In October 1944, a scandal was averted when Arthur and Jessie tied the knot at a registry office in Stratford, her four-month baby bump covered by a simple white dress. East London looked as patched up and war-weary as the rest of Britain. Five long years of war had taken their toll. But Arthur and Jessie were the proudest, happiest couple alive. They were young and in love, and nothing else mattered.
There was no money or food for a reception, so they went to the pictures instead. Jessie can’t recall what they watched, because they were too busy kissing and cuddling. In the snug, dark warmth of the picture house, cocooned from poverty and the war, she melted into Arthur’s arms.

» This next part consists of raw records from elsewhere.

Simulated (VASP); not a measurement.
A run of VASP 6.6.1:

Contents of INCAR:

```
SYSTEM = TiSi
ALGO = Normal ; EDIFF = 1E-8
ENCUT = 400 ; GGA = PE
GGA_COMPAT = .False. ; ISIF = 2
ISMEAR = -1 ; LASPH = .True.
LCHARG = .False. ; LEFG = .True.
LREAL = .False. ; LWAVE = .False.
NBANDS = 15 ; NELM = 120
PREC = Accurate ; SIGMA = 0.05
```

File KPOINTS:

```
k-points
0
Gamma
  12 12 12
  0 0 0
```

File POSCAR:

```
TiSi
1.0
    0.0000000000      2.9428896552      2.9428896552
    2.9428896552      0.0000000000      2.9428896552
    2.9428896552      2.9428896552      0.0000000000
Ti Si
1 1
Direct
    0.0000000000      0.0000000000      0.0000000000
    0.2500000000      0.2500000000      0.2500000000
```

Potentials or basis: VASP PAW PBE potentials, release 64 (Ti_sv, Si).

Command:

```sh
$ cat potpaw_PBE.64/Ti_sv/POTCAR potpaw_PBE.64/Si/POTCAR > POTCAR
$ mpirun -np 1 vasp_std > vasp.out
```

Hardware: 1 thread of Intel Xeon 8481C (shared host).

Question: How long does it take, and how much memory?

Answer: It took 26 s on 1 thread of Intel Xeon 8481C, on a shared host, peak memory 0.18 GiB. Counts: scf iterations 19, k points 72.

‘I don’t half fancy you, Mrs Smith,’ he whispered in the darkness. ‘I can’t keep me hands off you.’
‘You’re not so bad yourself, Mr Smith,’ she giggled.
Jessie waited for the romance to fade, as so many people told her it would. But the strange thing was, it didn’t. Not after their first daughter, a little girl also called Jessie, screamed her way into the world in March 1945, two months before the war ended in Europe. Nor when their second daughter, a little smasher by the name of Maureen, joined their family sixteen months later.
When she gave birth to baby David in September 1947, followed by Brian just over a year later, she was as crazy over her Arthur as the day they had set eyes on each other in the rag factory.
‘Blimey, love, I’ve only got to wink at you to get you in the family way,’ Arthur joked, when she gave birth at home to Linda in November 1949, followed by Pamela in February 1951.
‘Just as well we like nippers,’ she laughed. And she really did. Every child born to her and Arthur was an extension of their love, and their family grew stronger and happier with each perfect baby she delivered.
In 1948, they got a council house, a lovely new build in Dagenham, with, glory of glories, an indoor lav, running water and three whole bedrooms.
‘How do you do it, Jessie?’ her neighbour May Spratt asked, over their twice-weekly treat, a fag in the kitchen, shortly after she gave birth to their seventh child, Julie, in July 1952. ‘All your kiddies are immaculately turned out.’
‘Search me,’ Jessie shrugged. ‘Actually, tea. That’s what keeps me going, so be a pal, May, and stick the kettle on!’
Tea definitely helped – there was a never a time Jessie didn’t have a huge brown pot covered in a knitted tea cosy on the go – but there was something else she realised as food rationing ground on and on. The war had been horrible, but it hadn’t half made her resourceful. She never bought anything that she could make herself, and all her free time was spent sewing and knitting baby clothes. Jessie’s hands were in perpetual motion and she could jig a baby on one hip, whilst stirring a pot or unravelling knitting with the other.
Breakfast was an enormous pot of porridge made with water, and tea was bread and jam, or bread and dripping (with yesterday’s bread), washed down with a gallon of well-mashed tea. Once a week, Jessie would cook a stew, made of scrag-end meat simmered for hours with a pennyworth of potherbs. She had an alchemist’s gift for conjuring up meals from nothing.
When she wasn’t cooking, cleaning, darning or wiping noses, Jessie was scrubbing. Cloth baby napkins and Arthur’s work clothes would be scrubbed down in the old dolly tub, before being wrung out through a giant mangle.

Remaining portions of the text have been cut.